Giuliani: ‘Nothing Wrong’ With Getting Political Dirt From Russians

REUTERS/Ronen Zvulun
REUTERS/Ronen Zvulun

The Trump campaign’s attempt to solicit political assistance from agents of the Russian government was perfectly legal, the president's personal lawyer Rudy Giuliani suggested on Sunday, calling it was a completely defensible political move.

“There’s nothing wrong with taking information from Russians,” Giuliani told CNN’s Jake Tapper in an interview on Sunday morning, referring to a June 2016 Trump Tower meeting at which Donald Trump Jr. and Jared Kushner solicited dirt on Hillary Clinton from people they believed to be acting at the behest of the Russian government.

Pressed by Tapper on whether it’s “okay” to use information stolen by adversarial foreign governments in the service of a presidential candidacy, Giuliani replied, “it depends on the stolen material.”

The investigative report from Special Counsel Robert Mueller released this week reviewed evidence that Don Jr. and Kushner may have violated campaign finance laws by enthusiastically taking that Trump Tower meeting in anticipation of receiving opposition research from two Russian attorneys with ties to the country’s government.

Mueller concluded that there was not sufficient evidence to charge anyone on the Trump campaign with soliciting an illegal in-kind contribution from a foreign national.

In the interview, Giuliani sought to shift the focus from whether the conduct was ethically defensible to whether it violated the letter of the law.

“We’re gonna get into morality? That’s not what prosecutors look at, morality,” Giuliani said. “This didn’t become an international scandal because of immorality. It became an international scandal because the president was accused of violating the law, falsely.”

The line of questioning was prompted by a statement this week from Mitt Romney, a senator from Utah and the 2012 Republican presidential nominee. Romney said he was “appalled” that “fellow citizens working in a campaign for president welcomed help from Russia.”

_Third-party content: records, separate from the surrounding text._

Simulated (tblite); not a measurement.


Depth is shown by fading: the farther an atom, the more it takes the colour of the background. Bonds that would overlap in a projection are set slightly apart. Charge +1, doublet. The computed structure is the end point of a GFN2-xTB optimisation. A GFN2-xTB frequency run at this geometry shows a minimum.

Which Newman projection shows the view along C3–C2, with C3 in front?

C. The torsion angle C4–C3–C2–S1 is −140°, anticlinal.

Pressed on the question of morality, and whether such conduct was defensible even putting aside legal questions, Giuliani compared the acceptance of information stolen by a hostile foreign government to any other “immoral” conduct by a political campaign.

“I’d like to take a good look at Romney’s campaign and see if there were any immoral or unethical things done by the people working for him that he didn’t know about,” Giuliani said. “If there weren’t than it was the only campaign in history because he’s maybe holier than the holiest one.”